The Canaport terminal in Canada received its first shipment of LNG in June, marking entry of Spain’s Repsol into the North American natural gas market.
The terminal is the first of its kind to be built on the east coast of North America in 30 years and the first ever to be built in Canada.
Regasified LNG from the Canaport LNG Terminal will flow through the 90-mile Brunswick pipeline connecting the terminal to the existing Maritimes & Northeast Pipeline at the Canada/U.S. border. All of the capacity on the pipeline is subscribed by Respol.

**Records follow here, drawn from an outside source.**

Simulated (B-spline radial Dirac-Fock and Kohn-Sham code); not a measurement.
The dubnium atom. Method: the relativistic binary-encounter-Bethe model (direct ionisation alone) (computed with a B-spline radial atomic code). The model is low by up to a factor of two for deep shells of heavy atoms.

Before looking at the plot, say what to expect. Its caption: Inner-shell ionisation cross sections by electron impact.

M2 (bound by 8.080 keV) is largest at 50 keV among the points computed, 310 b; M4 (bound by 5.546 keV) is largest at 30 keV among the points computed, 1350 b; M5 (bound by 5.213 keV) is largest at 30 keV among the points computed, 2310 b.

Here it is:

The new terminal will provide supplies of natural gas to homes, businesses and industry in Canada and the northeast U.S. In Canada, working with Irving Oil, Repsol has supply contracts with a number of other gas sources that will complement the operations at the Canaport LNG Terminal, located in Saint John, New Brunswick, and ensure that their clients have access to competitively priced and reliable natural gas supplies delivered under flexible contractual arrangements.
The Canaport terminal is one of Repsol’s 10 key growth projects outlined in its 2008-2012 Strategic Plan. Repsol is also participating in the construction of an LNG liquefaction plant in Peru, where the company will purchase 100% of the LNG produced beginning in 2010.
Repsol holds a 75% ownership stake in Canaport LNG and Irving Oil holds 25%.